There was a great turn out from local people to both these events. Good effort from EWRCo. for putting them on. Some of the staff were more knowledgeable / forthcoming than the low base of last year’s “no new information” event in Haslingfield. One thing I did notice was that EWRCo. staff never took any notes of what had been said to them, either they have good memories or perhaps the input is filed in the bin. Tick box exercise or consultation with the public? You decide.

Figure 1 Cambridge Approaches Protest in the Eversdens 22nd June 2023

Figure 2 Cambridge Approaches Protest in Harston 26th June 2023 (front page on the Cambridge News and the Independent)
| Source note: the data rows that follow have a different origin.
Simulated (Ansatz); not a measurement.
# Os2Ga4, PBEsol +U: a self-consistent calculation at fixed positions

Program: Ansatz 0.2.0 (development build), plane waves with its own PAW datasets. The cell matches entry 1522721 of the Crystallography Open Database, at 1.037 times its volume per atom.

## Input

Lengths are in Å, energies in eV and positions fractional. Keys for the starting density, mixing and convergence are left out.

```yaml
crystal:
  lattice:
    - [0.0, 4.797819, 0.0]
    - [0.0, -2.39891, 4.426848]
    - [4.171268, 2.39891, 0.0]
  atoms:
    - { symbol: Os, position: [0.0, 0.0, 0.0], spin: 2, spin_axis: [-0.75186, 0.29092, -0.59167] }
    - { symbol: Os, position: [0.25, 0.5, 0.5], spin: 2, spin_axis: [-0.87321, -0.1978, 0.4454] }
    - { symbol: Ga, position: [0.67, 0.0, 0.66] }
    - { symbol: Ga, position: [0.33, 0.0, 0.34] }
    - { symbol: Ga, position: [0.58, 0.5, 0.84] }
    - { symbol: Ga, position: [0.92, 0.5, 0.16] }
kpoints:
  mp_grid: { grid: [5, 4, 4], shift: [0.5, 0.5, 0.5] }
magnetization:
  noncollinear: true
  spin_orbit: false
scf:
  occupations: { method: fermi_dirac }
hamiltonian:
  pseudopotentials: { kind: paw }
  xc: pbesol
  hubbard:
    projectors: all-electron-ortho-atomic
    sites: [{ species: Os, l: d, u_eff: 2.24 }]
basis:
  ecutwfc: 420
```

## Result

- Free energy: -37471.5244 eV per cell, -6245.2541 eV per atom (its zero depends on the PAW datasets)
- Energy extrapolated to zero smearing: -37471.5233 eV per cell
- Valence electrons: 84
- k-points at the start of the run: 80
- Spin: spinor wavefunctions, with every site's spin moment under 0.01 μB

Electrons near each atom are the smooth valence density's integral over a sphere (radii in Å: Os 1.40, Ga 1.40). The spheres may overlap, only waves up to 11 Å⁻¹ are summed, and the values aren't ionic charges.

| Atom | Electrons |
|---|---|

Noisy Protest at the EWR Drop-in Event Harston 26/6/2023

There was also a good turnout from local politicians. We even had the Lib Dem MP candidate for the next General Election acknowledge the poor business case that the railway has in a tweet shortly after the event. Her opposite number also appeared in a puff of blue smoke and told the assembled crowds that “personally, he was against the railway” to great applause.  Democracy in action for the politicians.

In contrast, EWRCo. continued like the Titanic, completely unsinkable.

Figure 3 Is EWR Unsinkable?

As always there were interesting conversations with EWRCo. staff inside the hall. Here are some of them. Do add more in the comments. I have changed the names to protect the innocent! (with apologies to Douglas Adams).

“I spoke to a business case guy, Marvin, who had been at EWR a year. He said he had never worked on a project with a lower BCR than this one.  He also encouraged me to keep fighting the project(!) and didn’t make it sound like the northern approach was off the table.”

There was a recorded video of Beth West at the end of the room. It seems that someone had been sick over the video screen. Afterwards Trillian explained “Sorry, but my son vomited over the Beth West video screen”. I suspect it was at the point where Ms West was explaining that Tempsford is a brown-field site, even though RAF Tempsford is outside the 2km catchment for the station. Unfortunate, but understandable – the vomiting that is.

“I spoke to Zaphod on the business case side. He did not know that the local plan was held up by the water infrastructure. ‘Yeah, someone else told me that, just now’” I mean EWRCo. has only spent £150 million over the past two years studying the problem, you can’t expect them to know about our water infrastructure problems can you?

Zaphod also said, ‘we’re going to have to work hard on the business case because we have chosen the most expensive route. Yes, we also need to look at the local plan. I asked about there being only 20% of Cambridge commuters from Cambourne using the railway and would that not make the roads busier. He said ‘yes, rail is not a dominant mode [of transport]’. He also said, ‘it’s about houses, it’s always been about houses’.”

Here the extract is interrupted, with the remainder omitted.